Everyone probably already knows how this business of the Jesus of history and the Christ became an issue, the presumption being that we cannot know much at all, if anything, about the Jesus of history because what we have in Scripture is a cleansed, idealized, and politicized Christ. That is old news. It sounds like some kind of arcane theoretical statement. It may seem like this is the dry debate stuff of academics pondering things that have little affect on the folks in the pew. But read this again.
A layman, presumedly since he did not identify himself as a pastor, now insists that the historical Jesus has no relation to the Christ whom we worship and to whom we pray. A pastor of the ELCA, presumedly in good standing on their roster, has publicly stated that Christian belief exists without evidence. In other words, both sides of the pew are saying that history, fact, and event are divorced from belief and faith. It may be true, though we have no evidence, yet we worship and pray to what we believe is true. This is the emptiness of modernity and its separation of faith from history, truth from fact, and belief from reality. Is it no wonder that such churches are as empty as their Gospel -- or should be! When the Word made flesh is divorced from the Word that is written, both are less than what they claim and we have nothing but imagined truth.
What is most distressing is when you see that the debates of academics has filtered down into the pew and become the ground, or lack of foundation, for the faith of the faithful. Sadly, academia has become the realm of the specialist who is an expert in some small matter and who then sees everything through the lens of that small matter but who fails to see the whole. Pastors are not specialists and should never become such. We are not given the privilege of wondering about things but instead are called to ponder the mystery of the faith: Christ was born, Christ lived, Christ died, Christ rose again, and Christ now sits at the right hand of the Father. All of this for us and our salvation.
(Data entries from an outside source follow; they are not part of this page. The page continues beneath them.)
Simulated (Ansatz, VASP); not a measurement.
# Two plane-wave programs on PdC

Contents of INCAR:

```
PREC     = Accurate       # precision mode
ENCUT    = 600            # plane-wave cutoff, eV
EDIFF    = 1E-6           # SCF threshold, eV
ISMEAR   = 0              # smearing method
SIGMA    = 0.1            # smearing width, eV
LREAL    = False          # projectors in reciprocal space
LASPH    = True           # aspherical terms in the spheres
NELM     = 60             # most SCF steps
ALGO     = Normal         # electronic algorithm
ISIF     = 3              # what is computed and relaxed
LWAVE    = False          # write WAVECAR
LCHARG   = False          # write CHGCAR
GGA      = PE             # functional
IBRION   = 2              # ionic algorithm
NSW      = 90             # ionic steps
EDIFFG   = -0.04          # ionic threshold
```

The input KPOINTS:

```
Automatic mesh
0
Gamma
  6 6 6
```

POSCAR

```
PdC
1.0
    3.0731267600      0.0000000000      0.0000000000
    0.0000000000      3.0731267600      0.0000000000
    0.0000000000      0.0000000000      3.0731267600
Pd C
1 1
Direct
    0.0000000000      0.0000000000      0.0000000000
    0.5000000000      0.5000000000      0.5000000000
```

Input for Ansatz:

We ponder this not as some intellectual curiosity but as the message given to us to proclaim -- not as a belief divorced from history but as that event that all history looked toward and by which all history has been transformed. It is the cosmic message that is bigger than all of us but the personal message that rescues, redeems, and restores the lost one soul at a time. It is the Word that delivers the guilty from sin, the dying from death, and the lost to a destiny of hope. This is not imagined by the mind but planted in history that it might be planted in us by the Spirit. It is not a faith divorced from fact but built upon the facts fully attested by witnesses. Those who are enlivened by this Spirit to the life that Christ won and bestows become witnesses -- not to the event but to the Word.
What appeal does a belief divorced from history have? Duh, we live in a world which has disowned its own past and invented its own history. Of course this appeals to a world in which belief is merely personal feeling and conviction and truth is one person wide and deep. But this can never become the same as the faith of the fathers, built upon the foundation of the prophets and apostles and evangelists, and delivered to us as the truth that is true whether we believe it or not and efficacious -- delivering to us that which it speaks. Lutherans beware! This is not the faith the Reformers stood for. Do not settle for such a groundless truth. This is not our legacy and this is not our confession.
1 comment:
Ah yes the fruits of the Ecumenical Movement, the watering down the Christian Faith so that all can be unitarians. No thank you!